NASA’s WISE mission completes first extensive sky survey

WISE has observed more than 100,000 asteroids — most in the main belt between Mars and Jupiter, but some near-Earth objects, asteroids, and comets as well.Provided by NASA Headquarters, Washington, D.C.
By | Published: July 20, 2010 | Last updated on May 18, 2023

Wise mission Pleiades
This image shows the famous Pleiades cluster of stars as seen through the eyes of WISE, NASA’s Wide-field infrared Survey Explorer. The mosaic contains a few hundred image frames — just a fraction of the more than one million WISE has captured so far as it completes its first survey of the entire sky in infrared light.
NASA/JPL-Caltech/UCLA
July 20, 2010
NASA’s Wide-field Infrared Survey Explorer (WISE) completed its first survey of the entire sky July 17. The mission has generated more than one million images so far, everything from asteroids to distant galaxies.

“Like a globe-trotting shutterbug, WISE has completed a world tour with 1.3 million slides covering the whole sky,” said Edward Wright from University of California, Los Angeles.

Some of these images have been processed and stitched together into a new picture. It shows the Pleiades cluster of stars, also known as the Seven Sisters, resting in a tangled bed of wispy dust. The pictured region covers 7 square degrees, or an area equivalent to 35 Full Moons, highlighting the telescope’s ability to take wide shots of vast regions of space.

The new picture was taken in February. It shows infrared light from WISE’s four detectors in a range of wavelengths. This infrared view highlights the region’s expansive dust cloud, which the Seven Sisters and other stars in the cluster are passing through. Infrared light also reveals the smaller and cooler stars of the family.

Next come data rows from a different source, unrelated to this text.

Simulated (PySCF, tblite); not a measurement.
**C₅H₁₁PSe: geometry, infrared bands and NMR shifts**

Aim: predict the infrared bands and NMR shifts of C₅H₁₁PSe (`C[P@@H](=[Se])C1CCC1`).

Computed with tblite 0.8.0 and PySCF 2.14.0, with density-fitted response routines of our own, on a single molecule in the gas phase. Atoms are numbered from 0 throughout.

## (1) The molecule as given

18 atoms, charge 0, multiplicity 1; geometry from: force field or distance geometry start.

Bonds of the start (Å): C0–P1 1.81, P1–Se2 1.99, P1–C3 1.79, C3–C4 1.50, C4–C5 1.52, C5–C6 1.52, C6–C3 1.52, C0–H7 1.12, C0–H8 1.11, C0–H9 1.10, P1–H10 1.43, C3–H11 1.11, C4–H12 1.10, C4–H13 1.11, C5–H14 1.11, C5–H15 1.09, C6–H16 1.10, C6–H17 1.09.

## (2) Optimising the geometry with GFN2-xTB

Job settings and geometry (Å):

“The WISE all-sky survey is helping us sift through the immense and diverse population of celestial objects,” said Hashima Hasan from NASA Headquarters in Washington, D.C. “It’s a great example of the high impact science that’s possible from NASA’s Explorer Program.”

The first release of WISE data, covering about 80 percent of the sky, will be delivered to the astronomical community in May 2011. The mission scanned strips of the sky as it orbited around Earth’s poles since it launched last December. WISE always stays over Earth’s day-night line. As Earth moves around the Sun, new slices of sky come into the telescope’s field of view. It has taken 6 months, or the amount of time for Earth to travel halfway around the Sun, for the mission to complete one full scan of the entire sky.

For the next 3 months, the mission will map half of the sky again. This will enhance the telescope’s data, revealing more hidden asteroids, stars, and galaxies. The mapping will give astronomers a look at what has changed in the sky. The mission will end when the instrument’s block of solid hydrogen coolant, which is needed to chill its infrared detectors, runs out.

“The eyes of WISE have not blinked since launch,” said William Irace from NASA’s Jet Propulsion Laboratory (JPL) in Pasadena, California. “Both our telescope and spacecraft have performed flawlessly and have imaged every corner of our universe, just as we planned.”

So far, WISE has observed more than 100,000 asteroids, both known and previously unseen. Most of these space rocks are in the main belt between Mars and Jupiter. However, some are near-Earth objects, asteroids, and comets with orbits that pass relatively close to Earth.

WISE has discovered more than 90 of these new near-Earth objects. The infrared telescope is also good at spotting comets that orbit far from Earth, and has discovered more than a dozen of these so far.

WISE’s infrared vision also gives it the unique ability to pick up the glow of cool stars, called brown dwarfs, in addition to distant galaxies bursting with light and energy. These galaxies are called ultraluminous infrared galaxies, and WISE can see the brightest of them.

“WISE is filling in the blanks on the infrared properties of everything in the universe from nearby asteroids to distant quasars,” said Peter Eisenhardt of JPL. “But the most exciting discoveries may well be objects we haven’t yet imagined exist.”